I have been using QIIME2 since 2019 and I consider myself to be relatively experienced with the pipeline at this point. It's been a long time since the last time I trained my own classifier using SILVA database data. If I remember it correctly, it used to take around 1-2 hours to train a new classifier fully. I'm interested in comparing multiple classifiers trained using different parameters to find the optimal classification for our data. However, I'm currently training a new classifier and it is taking days long, which worries me a bit.
To be more specific, I'm executing the RESCRIPt hard mode pipeline (you can find it here: Processing, filtering, and evaluating the SILVA database (and other reference sequence data) with RESCRIPt). I'm running the fit-classifier-naive-bayes using the "SILVA_138.1_SSURef_tax_silva.fasta" file available at SILVA database along with its correspondent mapping, taxonomy and tree files. Also, I'm using a machine with 516 GB of RAM available, the analysis is currently stabilized at 112 GB.
It's been a long time since I ran the RESCRIPt pipeline, the SILVA version around that time was 128 (360 MB), which is basically half the size of today's SILVA 138 (698 MB). Nevertheless, it seems rather strange that it is taking so long. Even if the file size is double, the time seems to be multiplied more than ten times (the struggle) . Am I the only one with this issue? Is it really taking much more time to train the classifier? Or is my memory incorrect?
If you are running fit-classifier-naive-bayes on the raw files w/o any data reduction, e.g. dereplication or quality filtering, then it'll certainly require lots of time and memory. That's, 2,224,740 sequences!

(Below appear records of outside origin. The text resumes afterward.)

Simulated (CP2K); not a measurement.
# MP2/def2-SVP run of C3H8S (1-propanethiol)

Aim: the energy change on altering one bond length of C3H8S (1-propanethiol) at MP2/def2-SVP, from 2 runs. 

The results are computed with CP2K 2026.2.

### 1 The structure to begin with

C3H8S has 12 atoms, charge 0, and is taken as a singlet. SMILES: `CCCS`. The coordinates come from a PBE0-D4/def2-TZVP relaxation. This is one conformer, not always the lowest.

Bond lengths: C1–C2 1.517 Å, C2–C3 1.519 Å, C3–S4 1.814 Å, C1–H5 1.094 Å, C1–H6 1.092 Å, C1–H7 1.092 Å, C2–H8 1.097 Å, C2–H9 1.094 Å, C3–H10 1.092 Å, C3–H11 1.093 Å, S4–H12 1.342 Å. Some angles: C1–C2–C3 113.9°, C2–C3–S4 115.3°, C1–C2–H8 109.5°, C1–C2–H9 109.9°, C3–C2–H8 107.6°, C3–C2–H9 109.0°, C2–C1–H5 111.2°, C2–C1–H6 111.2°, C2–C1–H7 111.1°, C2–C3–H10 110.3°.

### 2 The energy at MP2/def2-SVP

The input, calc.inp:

I'd highly suggest you at least run qiime rescript dereplicate ... with the --p-mode 'uniq' flag at a minimum. If that does not help, then you should consider running some of the other steps prior to this, e.g.qiime rescript cull-seqs ... as outlined in the tutorial. There are quite a few low-quality sequences in the full database, that should be removed. There is also redundant sequence data too...
Just as a reference, I can train and use the full length SILVA 138.1 classifier on my M1 Max with 64 GB RAM after performing some of the curation steps outline in the tutorial. I think it takes about 3-4 hours.
But it appears you have the memory for this... so you'll likely have to wait a long time. I can't really give an estimate, but perhaps days, as you've noted?
Hey @SoilRotifer, thank you so much for the insights!
I will try to clean the raw data as you suggested. Perhaps it will take less time. I think 3-4 hours is what I'm aiming for.
RAM is not the issue here. I was really worried about it taking much more time than I remembered. I guess a significant proportion of SILVA data is garbage then. So let's clean it up!